It’s not just the Second Avenue Subway: Nearly all urban rail projects in the US cost much more than their European counterparts.
In late December, The New York Times published a bombshell article by Brian Rosenthal about high construction costs on the New York City subway. Doing painstaking investigative work building on a set of numbers I blogged about in 2011, Rosenthal showed how, at $2.6 billion per mile, New York’s Second Avenue Subway broke records for its costs, and that all of the reasons subway officials offered were excuses. The article documented poor contracting practices, bad management, and union featherbedding.

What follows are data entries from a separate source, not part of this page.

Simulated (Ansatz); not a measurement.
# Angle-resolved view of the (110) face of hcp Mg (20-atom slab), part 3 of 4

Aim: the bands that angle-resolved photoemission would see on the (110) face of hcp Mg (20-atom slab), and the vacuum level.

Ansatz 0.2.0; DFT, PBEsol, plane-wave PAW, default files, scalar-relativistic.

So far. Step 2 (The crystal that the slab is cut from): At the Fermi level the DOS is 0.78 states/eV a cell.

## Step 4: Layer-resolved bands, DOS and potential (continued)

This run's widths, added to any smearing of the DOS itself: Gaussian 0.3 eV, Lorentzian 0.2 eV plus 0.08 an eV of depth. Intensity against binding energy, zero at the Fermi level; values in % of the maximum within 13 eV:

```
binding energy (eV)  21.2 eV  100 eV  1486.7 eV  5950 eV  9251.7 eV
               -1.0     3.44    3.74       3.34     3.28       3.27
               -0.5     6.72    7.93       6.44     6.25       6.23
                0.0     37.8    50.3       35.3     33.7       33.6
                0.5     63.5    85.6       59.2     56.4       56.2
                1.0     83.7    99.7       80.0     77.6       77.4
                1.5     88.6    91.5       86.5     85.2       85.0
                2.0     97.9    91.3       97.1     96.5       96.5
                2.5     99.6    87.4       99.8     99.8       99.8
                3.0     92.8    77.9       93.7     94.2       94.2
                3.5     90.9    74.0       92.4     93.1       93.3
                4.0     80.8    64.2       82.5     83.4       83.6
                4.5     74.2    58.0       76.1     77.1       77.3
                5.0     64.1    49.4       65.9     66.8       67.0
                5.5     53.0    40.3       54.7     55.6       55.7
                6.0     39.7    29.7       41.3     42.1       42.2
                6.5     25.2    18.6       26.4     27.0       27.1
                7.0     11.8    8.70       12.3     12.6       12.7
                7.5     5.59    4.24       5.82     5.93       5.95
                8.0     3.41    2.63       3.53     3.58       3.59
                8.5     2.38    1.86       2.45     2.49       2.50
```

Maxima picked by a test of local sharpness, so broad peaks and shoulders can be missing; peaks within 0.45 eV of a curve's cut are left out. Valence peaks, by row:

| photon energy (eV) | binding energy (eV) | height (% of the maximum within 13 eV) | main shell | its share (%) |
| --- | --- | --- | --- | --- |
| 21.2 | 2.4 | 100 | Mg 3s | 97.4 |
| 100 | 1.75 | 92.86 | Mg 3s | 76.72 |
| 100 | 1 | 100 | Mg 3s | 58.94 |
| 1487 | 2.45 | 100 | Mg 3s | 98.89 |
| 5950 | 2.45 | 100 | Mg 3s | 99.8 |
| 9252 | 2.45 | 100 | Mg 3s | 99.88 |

Unfortunately, what Rosenthal portrays as a New York affliction is in fact a nationwide problem. The construction costs of American rail transit are a multiple of such costs in peer countries, for both subways and light-rail lines. Many US lines that would be easy to justify economically if they cost as much as in France or Sweden are marginal at current American costs. Every city that hopes to expand its transit network should pay closer attention to best industry practices abroad if it wants its investments to be cost-effective.
How much does rail cost? The approximate range of underground rail construction costs in continental Europe and Japan is between $100 million per mile, at the lowest end, and $1 billion at the highest. Most subway lines cluster in the range of $200 million to $500 million per mile; in Amsterdam, a six-mile subway line cost 3.1 billion Euros, or about $4 billion, after severe cost overruns, delays, and damage to nearby buildings. The Second Avenue Subway is unique even in the US for its exceptionally high cost, but elsewhere, the picture is grim by European standards.